Then run "top -Uroot".  The sleep process is listed as having a NICE value
of -111.  Other values besides 31 produce the same result.
>Fix:
      My guess is that it's probably in /usr/src/usr.bin/top/machine.c about line 747 or so, but I haven't had time to dig into it.
>Release-Note:
>Audit-Trail:

From: Bruce Evans <bde@zeta.org.au>
To: "J. Porter Clark" <jpc@drum.msfc.nasa.gov>
Cc: freebsd-gnats-submit@FreeBSD.org, freebsd-i386@FreeBSD.org
Subject: Re: i386/73328: top shows NICE as -111 on processes started by idprio
Date: Sun, 31 Oct 2004 23:15:43 +1100 (EST)

 On Sat, 30 Oct 2004, J. Porter Clark wrote:
 
 > >Description:
 >       The "top" program shows a NICE value of -111 for programs started by
 > idprio 31.  On 4.X, the "correct" value of 52 is shown.
 > >How-To-Repeat:
 >       As root, run "idprio 31 sleep 500 &".
 > Then run "top -Uroot".  The sleep process is listed as having a NICE value
 > of -111.  Other values besides 31 produce the same result.
 > >Fix:
 >       My guess is that it's probably in /usr/src/usr.bin/top/machine.c about line 747 or so, but I haven't had time to dig into it.
 
 I use this fix.  It may be out of date, and the comments about the "base"
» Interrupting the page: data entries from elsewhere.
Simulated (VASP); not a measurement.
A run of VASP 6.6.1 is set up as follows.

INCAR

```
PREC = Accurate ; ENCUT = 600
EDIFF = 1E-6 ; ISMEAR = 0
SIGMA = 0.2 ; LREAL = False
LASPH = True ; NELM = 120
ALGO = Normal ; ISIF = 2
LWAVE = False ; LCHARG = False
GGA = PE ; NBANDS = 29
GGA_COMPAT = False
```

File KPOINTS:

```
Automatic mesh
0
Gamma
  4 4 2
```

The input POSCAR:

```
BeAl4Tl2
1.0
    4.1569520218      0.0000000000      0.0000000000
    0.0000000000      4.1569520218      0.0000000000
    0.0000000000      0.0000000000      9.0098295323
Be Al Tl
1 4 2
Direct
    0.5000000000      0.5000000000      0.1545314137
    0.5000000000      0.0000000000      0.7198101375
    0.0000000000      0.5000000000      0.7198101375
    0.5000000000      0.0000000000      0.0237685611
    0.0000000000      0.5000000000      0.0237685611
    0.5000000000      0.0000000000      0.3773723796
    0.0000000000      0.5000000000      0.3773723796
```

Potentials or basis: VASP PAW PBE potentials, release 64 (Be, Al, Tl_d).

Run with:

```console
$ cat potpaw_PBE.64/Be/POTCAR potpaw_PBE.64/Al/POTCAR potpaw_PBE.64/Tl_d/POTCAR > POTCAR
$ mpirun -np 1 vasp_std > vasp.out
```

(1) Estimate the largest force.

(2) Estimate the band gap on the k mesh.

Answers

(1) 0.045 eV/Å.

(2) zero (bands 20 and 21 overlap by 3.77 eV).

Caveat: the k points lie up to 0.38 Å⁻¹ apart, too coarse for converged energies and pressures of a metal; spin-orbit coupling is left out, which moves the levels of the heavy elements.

 priority are too verbose and not quite right.
 
 %%%
 Index: machine.c
 ===================================================================
 RCS file: /home/ncvs/src/usr.bin/top/machine.c,v
 retrieving revision 1.51
 diff -u -2 -r1.51 machine.c
 --- machine.c	6 Jun 2004 19:59:06 -0000	1.51
 +++ machine.c	7 Jun 2004 04:37:20 -0000
 @@ -573,18 +573,67 @@
  	    smpmode ? smp_Proc_format : up_Proc_format,
  	    pp->ki_pid,
 -	    namelength, namelength,
 -	    (*get_userid)(pp->ki_ruid),
 -	    pp->ki_pri.pri_level - PZERO,
 -
 -	    /*
 -	     * normal time      -> nice value -20 - +20
 -	     * real time 0 - 31 -> nice value -52 - -21
 -	     * idle time 0 - 31 -> nice value +21 - +52
 +	    namelength, namelength, (*get_userid)(pp->ki_ruid),
 +  	    pp->ki_pri.pri_level - PZERO,
 +	    /*-
 +	     * Mapping from various disorganized priority schemes to ordered
 +	     * pseudo-nice values:
 +	     *
 +	     * interrupt thread        base pri  0 - 63   -> nice -180 - -117
 +	     * top half kernel thread  base pri  64 - 127 -> nice -116 -  -53
 +	     * realtime user threads   rtprio    0 - 31   -> nice  -52 -  -21
 +	     * normal user threads     nice     -20 - +20 -> nice  -20 -  +20
 +	     * idle user threads       idprio    0 - 31   -> nice  +21 -  +52
 +	     *
 +	     * The number of interest is really the "base" priority of the
 +	     * process, not the niceness of the process directly.  The base
 +	     * priority should be what is is td->td_base_pri in the kernel,
 +	     * which is ki_pri.pri_native here.  In practice, that can't
 +	     * be used directly and the workarounds are complicated because
 +	     * of the following bugs:
 +	     *     o td->td_base_pri is changed by priority propagation and
 +	     *       not even restored.  Thus it cannot be used to determine
 +	     *       the priority class.  The other priorities in k_pri can
 +	     *       be used for this, but they are set inconsistently too so
 +	     *       there is no one place that determines the correct base
 +	     *       priority.
 +	     *     o td->td_base_pri is not set to a useful value for normal
 +	     *       user threads.  It is initialized to 0 and only changed
 +	     *       by priority propagation.  Workaround: use the actual
 +	     *       nice value for the "base priority" of normal user
 +	     *       threads.
 +	     *     o kg->kg_user_pri (pri_user here) is not set to a useful
 +	     *       value for kernel threads.  It is initialized to PUSER
 +	     *       and never changed.  Something like it should be used
 +	     *       for all classes of threads to hold the previous priority
 +	     *       during priority propagation.  Then there might not need
 +	     *       to be a special variable for the user -> kernel
 +	     *       transitions (which are a type of priority propagation).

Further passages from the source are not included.